Certain words/phrases are detected inconsistently

toverainc / willow

Open source, local, and self-hosted Amazon Echo/Google Home competitive Voice Assistant alternative

https://heywillow.io/

Apache License 2.0

2.59k stars 96 forks source link

Certain words/phrases are detected inconsistently #200

Open mhilbush opened 1 year ago

mhilbush commented 1 year ago

I have two devices running Willow built from a repo I cloned on June 11. Each device is in a completely separate part of the house (1st floor kitchen and lower level family/rec room).

There are several words I use frequently in my home that Willow often detects inconsistently. This occurs with both devices.

“pool table” is sometimes also detected as “pull table”
“rec room” is sometimes also detected as “wreck room”
“sun room” is sometimes also detected as “summer”, “sunroom” and “sub room”

Please see issue #199 for a description and photos of the environment where my devices are located.

adamast0r commented 1 year ago

I am also having the same type of issues when mentioning the names of HA entities, an example would be:

"smart plug" being detected as "smart blur" or "smart blue"

kristiankielhofner commented 1 year ago

As a first pass at debugging this try updating your Willow Inference Server URL to our new implementation with a tweak:

https://wisng.tovera.io/api/asr?model=large&beam_size=5

In addition to our new WIS implementation that uses the highest possible quality settings available for Whisper. We default to the medium model with a beam size of 1 otherwise.

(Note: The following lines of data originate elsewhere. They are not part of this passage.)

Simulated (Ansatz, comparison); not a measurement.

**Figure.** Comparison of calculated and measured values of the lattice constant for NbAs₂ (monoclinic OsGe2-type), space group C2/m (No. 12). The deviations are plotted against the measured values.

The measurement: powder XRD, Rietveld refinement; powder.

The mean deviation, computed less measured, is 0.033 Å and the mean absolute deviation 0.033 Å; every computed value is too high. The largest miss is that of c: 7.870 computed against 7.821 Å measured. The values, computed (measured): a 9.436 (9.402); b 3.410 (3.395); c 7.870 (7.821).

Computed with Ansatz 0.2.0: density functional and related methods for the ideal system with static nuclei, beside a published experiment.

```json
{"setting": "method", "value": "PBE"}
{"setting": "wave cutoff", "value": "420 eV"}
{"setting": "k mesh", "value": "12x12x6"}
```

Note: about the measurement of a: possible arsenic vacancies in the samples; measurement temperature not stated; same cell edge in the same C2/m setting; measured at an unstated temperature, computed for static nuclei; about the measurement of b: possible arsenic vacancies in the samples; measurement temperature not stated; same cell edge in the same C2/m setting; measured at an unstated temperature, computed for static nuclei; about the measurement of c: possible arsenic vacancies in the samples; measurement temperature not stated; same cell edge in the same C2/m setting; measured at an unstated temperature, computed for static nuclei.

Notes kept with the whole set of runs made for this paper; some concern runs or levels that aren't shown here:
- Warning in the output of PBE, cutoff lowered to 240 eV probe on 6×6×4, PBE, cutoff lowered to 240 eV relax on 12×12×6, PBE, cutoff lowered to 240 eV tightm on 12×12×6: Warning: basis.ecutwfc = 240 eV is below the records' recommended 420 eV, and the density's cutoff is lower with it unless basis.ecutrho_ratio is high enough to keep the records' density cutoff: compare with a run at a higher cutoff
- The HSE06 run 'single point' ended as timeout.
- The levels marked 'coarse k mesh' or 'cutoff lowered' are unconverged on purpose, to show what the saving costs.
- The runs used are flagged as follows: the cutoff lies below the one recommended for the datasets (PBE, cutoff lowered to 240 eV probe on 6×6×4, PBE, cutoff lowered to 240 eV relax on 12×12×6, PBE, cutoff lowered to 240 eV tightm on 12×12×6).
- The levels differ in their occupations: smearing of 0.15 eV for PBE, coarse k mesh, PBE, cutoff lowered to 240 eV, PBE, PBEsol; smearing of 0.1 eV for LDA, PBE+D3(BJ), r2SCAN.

mhilbush commented 1 year ago

Thanks.

I set the WIS URL to what you indicated, built the image, and flashed my device.

It detects when I say the wake word (i.e. Alexa), but it's not showing any of the text spoken after the wake word.

This is what I'm seeing in the monitor (HTTP error 422).

I (06:39:36.230) WILLOW: Using WIS URL 'https://wisng.tovera.io/api/asr?model=large&beam_size=5'
I (06:39:36.240) WILLOW: WIS HTTP client starting stream, waiting for end of speech
I (06:39:39.044) WILLOW: AUDIO_REC_VAD_END
I (06:39:39.045) WILLOW: AUDIO_REC_WAKEUP_END
I (06:39:39.087) WILLOW: WIS HTTP client HTTP_STREAM_POST_REQUEST, write end chunked marker
I (06:39:39.175) WILLOW: WIS HTTP client HTTP_STREAM_FINISH_REQUEST
E (06:39:39.175) WILLOW: WIS returned HTTP error: 422
I (06:39:49.071) WILLOW: Wake LCD timeout, turning off LCD

Edit: Note, I also changed the Wake Word Recognition Operating Mode to DET_MODE_2CH_95

kristiankielhofner commented 1 year ago

I feel terrible...

I gave you the wrong URL! Sorry, brain fart on my part. The URL you should use is actually:

https://wisng.tovera.io/api/willow?model=large&beam_size=5

I'm really sorry about that, I promise I don't want to waste your time!

mhilbush commented 1 year ago

No worries.

mhilbush commented 1 year ago

Ok, it's working now. Thanks.

I'll spend some time with it tomorrow and get back to you.

kristiankielhofner commented 1 year ago

With the wisng endpoint (it's in beta) we have debug logging turned on so I was watching your sessions.

You exposed a bug in our production implementation - long story short this server has multiple GPUs and WIS wasn't pinned to the right one - so you were seeing ASR times of ~3s occasionally (load balancing across GPUs) but that is fixed now. You should consistently see response times in the 200-300ms range now.

I'm really off my game!

mhilbush commented 1 year ago

It was getting a bit late last night, but it did seem like it was taking longer than what was typical. I didn't think much of it at the time knowing it wasn't the full production implementation. Much quicker this morning.

stintel commented 1 year ago

I too experience some issues with certain phrases. My most problematic one seems to be "turn on desk light". Here are some wrong results:

Turn on this light.
Turn on the disc light.
Turn on the best glide. This seems to happen on small, medium and large models.

My workaround is to use an alias that is less "error" prone. I seem to have way better success with "workstation" as alias to "desk light".